A Winning Formula for Permitting
Another area that is not well understood, in my opinion, is the importance of being able to get the professional planning staff of the local governmental agency to recommend approval of your application. This is not always possible. Sometimes, even though the staff is in favor of your request, local politics of the community will not allow them to recommend a favorable vote. However, it is well worth the effort to make feasible changes to your project if it will ensure a favorable recommendation from the staff.
Consider this: some years ago, the National League of Cities conducted a survey throughout the United States. It found that more than 70 percent of the time, the first reviewing body – usually appointed officials – voted in accordance with the planning staff’s recommendations.

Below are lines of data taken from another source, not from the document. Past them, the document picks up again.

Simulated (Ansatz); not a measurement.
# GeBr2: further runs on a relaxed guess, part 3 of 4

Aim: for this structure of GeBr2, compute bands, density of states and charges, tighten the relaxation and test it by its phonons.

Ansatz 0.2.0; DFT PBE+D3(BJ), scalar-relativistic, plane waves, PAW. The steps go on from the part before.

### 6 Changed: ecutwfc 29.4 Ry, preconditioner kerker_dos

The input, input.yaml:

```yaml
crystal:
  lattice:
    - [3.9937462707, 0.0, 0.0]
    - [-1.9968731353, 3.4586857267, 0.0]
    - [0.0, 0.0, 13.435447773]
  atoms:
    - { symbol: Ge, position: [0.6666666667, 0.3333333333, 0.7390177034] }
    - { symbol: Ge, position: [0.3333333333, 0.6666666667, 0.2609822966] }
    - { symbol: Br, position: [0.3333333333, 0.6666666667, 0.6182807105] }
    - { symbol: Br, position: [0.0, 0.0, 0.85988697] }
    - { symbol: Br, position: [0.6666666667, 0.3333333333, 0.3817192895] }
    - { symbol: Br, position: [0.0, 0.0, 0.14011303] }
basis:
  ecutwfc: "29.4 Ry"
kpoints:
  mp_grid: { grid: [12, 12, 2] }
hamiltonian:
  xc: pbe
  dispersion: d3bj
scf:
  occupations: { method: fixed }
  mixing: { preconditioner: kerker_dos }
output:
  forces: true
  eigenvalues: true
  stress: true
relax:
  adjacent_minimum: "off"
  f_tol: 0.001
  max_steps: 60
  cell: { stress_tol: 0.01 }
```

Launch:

They further found that for those items that then either automatically made their way to elected officials or were appealed to the elected officials, the chances were less than 15 percent that the initial vote would be overturned! Therefore, if you enter the public hearing phase for your application with a staff recommendation to deny your project, you are fighting a very difficult uphill battle. The odds are stacked against you.
One of the best ways I know to gain staff support for your project is to hire a well-known local planning consultant who has a track record and is respected by the local planning staff. Generally, the staff will not come right out and recommend a single consultant. But, it is usually possible to get two or three names of local consultants with whom the local staff is comfortable. With a little more probing, you can generally get someone to tip his hand as to the consultant he prefers.
You may also have a favorite consultant who has worked for you in the past. But remember, your favorite consultant may be completely unknown to the local staff and decision makers. If you insist on using your favorite consultant, one solution to the problem is to have your person partner with a local consultant. That way, the project gets designed by someone with whom you are comfortable, while the local firm can act as spokesperson for you with local officials.
During the application phase, keep in mind the following strategies.
- Front load the project. When designing your plans to mine a property, many governmental agencies want the project to be divided into phases. If a project becomes controversial, one thing that frequently happens it that the decision makers will not approve all the phases in an effort to show the project opponents that they haven not “caved in” to the applicant. One way to counter this is to “front load” the phases of the project.
Some years ago, I knew I was going to have opposition from adjacent residents on one project application. The plans I submitted broke the project down into six phases, but approximately 80 percent of the reserves were included in phases one through three. After listening to those who opposed our project at the public hearing, the decision makers approved only phases one through three and denied phases four through six. The opponents left the hearing feeling that they had received “their day in court” and derailed half of our request. I, on the other hand, was very satisfied since, as stated earlier, 80 percent of the reserves in the phases that were included in the phases approved and knew that the time it would take to excavate the reserves that had been approved would exceed the time remaining on the lease.
- Supply a report for the planning staff. In preparing for every application, a decision must be made as to the amount of information that should be supplied to the planning staff. My feeling has always been to supply as much as possible. If the local planning staff is going to write a report on your project, the more information you submit in your application, the greater the chance is that the report the planning staff generates will be taken directly form the applicant’s submittal. This is always preferable to having the staff write a report about a subject they don’t understand very well.
- Work with all involved government agencies. Today, it is the law in many areas that, when an application is received, the local government agency circulates copies of the request to other government agencies and asks for their comments.